On-line version ISSN 2411-9717
Print version ISSN 0038-223X
J. S. Afr. Inst. Min. Metall. vol.113 n.6 Johannesburg Jun. 2013
S. KhoshjavanI; R. KhoshjavanII; B. RezaI
IDepartment of Mining and Metallurgy Engineering, Amirkabir University of Technology, Tehran, Iran
IIDepartment of Industrial Engineering, Faculty of Engineering, Torbat Heydariyeh Integrating Higher Education
In this investigation, the effects of different coal chemical properties were studied to estimate the coal Hardgrove Grindability Index (HGI) values index. An artificial neural network (ANN) method for 300 data-sets was used for evaluating the HGI values. Ten input parameters were used, and the outputs of the models were compared in order to select the best model for this study. A three-layer ANN was found to be optimum with architecture of five neurons in each of the first and second hidden layers, and one neuron in the output layer. The correlation coefficients (R2) for the training and test data were 0.962 and 0.82 respectively. Sensitivity analysis showed that volatile material, carbon, hydrogen, Btu, nitrogen, and fixed carbon (all on a dry basis) have the greatest effect on HGI, and moisture, oxygen (dry), ash (dry), and total sulphur (dry) the least effect.
Keywords: coal chemical properties, Hardgrove Grindability Index, artificial neural network, back-propagation neural network.
Coal is a heterogeneous substance that consists of combustible (organic matter) and non-combustible (moisture and mineral matter) materials. Coal grindability, usually measured by the Hardgrove Grindability Index (HGI), is of great interest since it is an important practical and economic property for coal handling and utilization, particularly for pulverized-coal-fired boilers.
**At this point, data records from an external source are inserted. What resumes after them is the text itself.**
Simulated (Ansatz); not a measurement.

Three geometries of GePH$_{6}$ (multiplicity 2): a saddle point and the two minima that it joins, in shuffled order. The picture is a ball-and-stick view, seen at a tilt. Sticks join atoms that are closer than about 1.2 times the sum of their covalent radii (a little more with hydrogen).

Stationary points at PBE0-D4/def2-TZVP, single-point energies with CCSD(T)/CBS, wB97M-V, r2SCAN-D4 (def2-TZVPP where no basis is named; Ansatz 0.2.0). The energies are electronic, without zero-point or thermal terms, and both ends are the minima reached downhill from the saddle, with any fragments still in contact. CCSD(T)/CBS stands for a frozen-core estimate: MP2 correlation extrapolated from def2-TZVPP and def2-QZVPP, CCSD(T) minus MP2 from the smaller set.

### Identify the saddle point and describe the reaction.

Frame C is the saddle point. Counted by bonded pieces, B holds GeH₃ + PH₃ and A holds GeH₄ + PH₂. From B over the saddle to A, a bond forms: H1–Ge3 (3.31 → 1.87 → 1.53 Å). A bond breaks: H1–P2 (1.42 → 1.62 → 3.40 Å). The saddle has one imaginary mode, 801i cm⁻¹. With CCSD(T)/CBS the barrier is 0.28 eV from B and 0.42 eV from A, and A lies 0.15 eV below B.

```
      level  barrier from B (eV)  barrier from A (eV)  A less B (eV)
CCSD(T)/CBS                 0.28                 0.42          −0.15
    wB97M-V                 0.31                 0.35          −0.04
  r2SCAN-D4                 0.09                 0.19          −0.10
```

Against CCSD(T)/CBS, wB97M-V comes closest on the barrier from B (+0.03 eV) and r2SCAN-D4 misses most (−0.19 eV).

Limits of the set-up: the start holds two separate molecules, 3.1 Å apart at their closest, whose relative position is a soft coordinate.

The grindability index of coal is an important technological parameter for understanding the behaviour and assessing the relative hardness of coals of varying rank and grade during comminution, as well as their coke-making properties. Grindability of coal, which is a measure of its resistance to crushing and grinding, is related to its physical properties, and chemical and petrographical composition (Özbayoglu, Özbayoglu, and Ózbayoglu, 2008). The investigation of the grindability of coal is important for any kind of utilization such as coal beneficiation, carbonization, and many others. The energy cost of grinding is significant at 5 to 15 kWh/t (Lytle, Choi, and Prisbrey, 1992).
Ural and Akyildiz (2004), Jorjani et al., (2008), and Vuthaluru et al. (2003) studied the effects of mineral matter content and elemental analysis of coal on the HGI of Turkish, Kentucky, and Australian coals respectivly. They found that water, moisture, coal blending, acid-soluble mineral matter content, and Na2O, Fe2O3, Al2O3, SO3, K2O, and SiO2 contents affect the grindability of coals. High ash and water- and acid-soluble content samples were found to have higher HGI values, whereas samples with high ash, high TiO2, MgO, and low water- and acid-soluble contents had lower HGI values. The relationships between grindability, mechanical properties, and cuttability of coal have been investigated by many researchers, who established close correlations between HGI and some coal properties. Tiryaki (2005) showed that there are strong relationships between the HGI of coal and its hardness characteristics.
In order to determine the comminution behaviour of coal, it is necessary to use tests based on size reduction. One of common methods for determining the grindability of coal is the HGI method. Soft or hard coals were evaluated for the grindability - toward 100. A coal's HGI depends on the coalification, moisture, volatile matter (dry), fixed carbon (dry), ash (dry), total sulphur (organic and pyretic, dry), Btu/lb (dry), carbon (dry), hydrogen, nitrogen (dry), and oxygen (dry) parameters. For example, if the carbon content is more than 60%, the HGI moves to maximum range (Parasher, 1987).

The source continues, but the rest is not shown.